GHOST IN A SHELL

18 APRIL — 30 APRIL, 2018

Featuring: Michaël Borremans, Pieter Brueghel, Francis Alÿs, Harold Ancart, René Magritte, Luc Tuymans

The show brings together a group of Belgian painters who span across centuries, and create moments of contemplation through their poetic observations of everyday life. Set within the historic hôtel de maître space, the works are contextualized by the domestic environment and evoke the Flemish tradition of painting and secular patronage. A figurative narrative becomes the leitmotif for the show, with the each artist’s approach to their subject yielding a partial and incomplete gesture. Each painting embodies a memory held in time and a voyeuristic look through another’s eyes.

A local scene of springtime flurry by Pieter Brueghel sets a historic touchpoint for the show, and offers a narrative recollection of daily life lived centuries ago. The 16th century Flemish master broke away from past tradition and focused on the celebration of the quotidian and domestic experiences.

Francis Alÿ​s, Michaël Borremans, and Luc Tuymans represent a generation of contemporary Belgian artists who seek to find meaning in figurative painting as an intimate and internal experience.​ Alÿs gravitates towards motifs that are at once abstract and replete with referential meaning. His diptych presents a Royal Logistic Corps soldier, stationed in repose, beside a colour patch taken from the soldier’s sleeve. Charged with poetic and political trauma, it magnifies a small moment.

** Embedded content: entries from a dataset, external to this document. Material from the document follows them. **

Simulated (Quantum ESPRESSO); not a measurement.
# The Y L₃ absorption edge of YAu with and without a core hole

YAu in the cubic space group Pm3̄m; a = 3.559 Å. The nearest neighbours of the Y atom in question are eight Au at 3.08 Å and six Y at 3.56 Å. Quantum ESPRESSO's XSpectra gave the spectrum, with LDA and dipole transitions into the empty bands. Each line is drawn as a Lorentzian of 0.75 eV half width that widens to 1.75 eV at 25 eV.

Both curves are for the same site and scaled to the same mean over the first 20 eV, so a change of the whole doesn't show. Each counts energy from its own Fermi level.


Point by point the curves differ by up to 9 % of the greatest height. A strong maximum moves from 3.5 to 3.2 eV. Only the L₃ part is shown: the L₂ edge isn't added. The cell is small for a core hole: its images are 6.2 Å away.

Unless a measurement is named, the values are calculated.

I don’t want to make portraits on a psychological level. I take all the ideas out of individuality and just leave the shell, the body. To make a portrait of someone on a psychological level, for me, is an impossibility; I am much more interested in the idea of masks, of creating a blindfolded space of mirrors. — Luc Tuymans

The haunting portraits by M​ichaël Borremans and Luc Tuymans are emblematic of each artist’s gesticulation and desire for probing psychological layers. Borremans’ hooded figure, softly titled L​ily, harkens to a childlike nightmare while Tuymans’s ​In the End You're Just Dad​ sets up a wordplay that memorializes one’s father.

The youngest of the group, Harold Ancart, has been an important voice in new generation of young Belgian artists. Ancart’s early works reveal his mastery as a draftsman as he attempts to capture the instability of images and failing echos of recollection. ​The works are meant to be viewed as fragments of thoughts and incomplete verses, embodied within the shell of the architectural space they inhabit.